The blog "And that's why you're single" is fast becoming a favorite of mine. The author, Moxie, frequently takes up reader's letters, dissecting them and then offering advice or asking questions about what the letter writer wrote. On today's post, she takes up a letter from a woman who writes in about why people aren't honest about what they want when they first start dating. It's a question I have asked myself many times.
The letter writer writes:
I wish someone would help me understand why people feel the need to lie about what they want as far as relationships.
MEN,If you just want sex…say thats all you want and make it crystal clear. LADIES,If you want an exclusive committed relationship that will lead to marriage and children say that and make it crystal clear. Why not make your wants, needs and desires known from the beginning so that neither party is wasting their time, money, and energy?

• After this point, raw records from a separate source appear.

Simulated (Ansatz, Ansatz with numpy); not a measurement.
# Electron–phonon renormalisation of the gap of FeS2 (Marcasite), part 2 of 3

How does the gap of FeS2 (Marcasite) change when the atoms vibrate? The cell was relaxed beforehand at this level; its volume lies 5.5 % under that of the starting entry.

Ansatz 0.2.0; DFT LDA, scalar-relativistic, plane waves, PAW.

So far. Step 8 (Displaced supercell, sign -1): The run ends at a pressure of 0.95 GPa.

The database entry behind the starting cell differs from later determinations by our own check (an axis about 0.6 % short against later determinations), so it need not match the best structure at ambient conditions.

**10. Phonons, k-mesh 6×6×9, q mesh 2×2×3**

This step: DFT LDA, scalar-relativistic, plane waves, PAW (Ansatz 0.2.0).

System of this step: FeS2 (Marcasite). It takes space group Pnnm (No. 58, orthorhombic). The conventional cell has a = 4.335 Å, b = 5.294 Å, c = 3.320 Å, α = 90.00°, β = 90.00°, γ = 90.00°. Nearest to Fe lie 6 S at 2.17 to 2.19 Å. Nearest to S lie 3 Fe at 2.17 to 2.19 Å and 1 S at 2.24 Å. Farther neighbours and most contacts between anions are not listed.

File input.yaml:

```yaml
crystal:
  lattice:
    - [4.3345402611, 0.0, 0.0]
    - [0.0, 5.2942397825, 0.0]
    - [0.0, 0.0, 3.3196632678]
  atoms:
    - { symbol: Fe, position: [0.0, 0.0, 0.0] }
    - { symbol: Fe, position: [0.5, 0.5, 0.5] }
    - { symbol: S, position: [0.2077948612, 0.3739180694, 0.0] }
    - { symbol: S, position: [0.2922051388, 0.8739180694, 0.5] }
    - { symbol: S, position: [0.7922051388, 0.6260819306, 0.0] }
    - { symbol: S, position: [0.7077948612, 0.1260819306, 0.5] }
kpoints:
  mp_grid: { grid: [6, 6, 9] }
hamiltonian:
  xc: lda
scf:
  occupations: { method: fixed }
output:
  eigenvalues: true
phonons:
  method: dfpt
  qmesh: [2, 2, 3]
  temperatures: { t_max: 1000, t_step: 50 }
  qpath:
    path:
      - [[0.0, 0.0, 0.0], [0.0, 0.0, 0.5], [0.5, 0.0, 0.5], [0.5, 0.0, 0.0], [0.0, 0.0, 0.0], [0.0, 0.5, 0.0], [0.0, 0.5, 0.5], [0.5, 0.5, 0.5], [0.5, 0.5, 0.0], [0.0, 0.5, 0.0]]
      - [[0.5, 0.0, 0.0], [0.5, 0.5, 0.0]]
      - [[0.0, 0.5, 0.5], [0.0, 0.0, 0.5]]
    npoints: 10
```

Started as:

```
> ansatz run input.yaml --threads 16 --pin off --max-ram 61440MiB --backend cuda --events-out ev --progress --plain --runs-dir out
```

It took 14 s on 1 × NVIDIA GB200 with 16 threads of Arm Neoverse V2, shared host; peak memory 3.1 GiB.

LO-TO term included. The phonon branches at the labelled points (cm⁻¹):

It makes no sense to me whatsoever.
First off, even for those who are quite confident, it's not always easy to lay out exactly what you want to another in the beginning. You don't know, for example, if doing so will be taken as coming on too strong or not. You might not be sure if the other person is wanting something totally different. And generally, in the beginning, most of us don't want to do anything that will increase the likelihood of being rejected.
I like Moxie's straight forward response to the letter writer:
You’re imploring that people act like adults. But to be honest I think you’re the one with an immature view of how people work. I don’t disagree that men could have some success by being honest about just wanting sex. There are women out there who can handle that and who won’t internalize or personalize it. But how do you expect a man to be able to discern between the woman who won’t get offended and the woman who will? How is he supposed to learn this after 1 or 2 dates? And why is it all up to the man to come clean and state his intentions clearly?Have women lost their ability to read situations and stopped trusting their guts?
Let's be honest. There's often another issue going on behind all of this. People don't know what they want. Or what they want changes as things go along, and so in declaring one thing forcefully in the beginning, you can easily be setting up a road block if something in the relationship changes.
Now, I don't think this means we should be wishy-washy or disingenuous. I tend to express my desire for a long term relationship right at the beginning of dating someone, so that anyone hoping for something casual can move on to someone else. And I also tend to speak about some of the qualities, values, and interests that I find attractive right away as well. However, one thing I have learned over the years is to let go of the "dream girl" narrative, and to be more open to meeting and being with someone who might be fairly different from the images and ideas in my mind.
The thing is that part of "being honest" is remaining truthful to the circumstances at hand. When you don't know another person, or when you are just getting to know someone, you have to consider timing. Spilling your deepest, darkest fears or secrets on a first date might be telling the truth, but it's also often experienced as something else by the other person. I once went on a date where the woman went on and on about the sexual abuse she'd experienced as a teenager, and how that impacted every relationship she had been in as an adult. This was coupled with, later on in the date, some graphic talk about sexual interests - which mostly made me feel uncomfortable and wondering how much of a mess any relationship with her might end up being. In both cases, she told the truth. But because of the fact that we were still basically strangers, that truth didn't really function with integrity.
So, I think it's always a balancing act, which is why I can sympathize with the letter writer's frustration, but feel - like Moxie - that her viewpoint is too simplistic.
How do you work with these issues while dating? What has your experience been with others?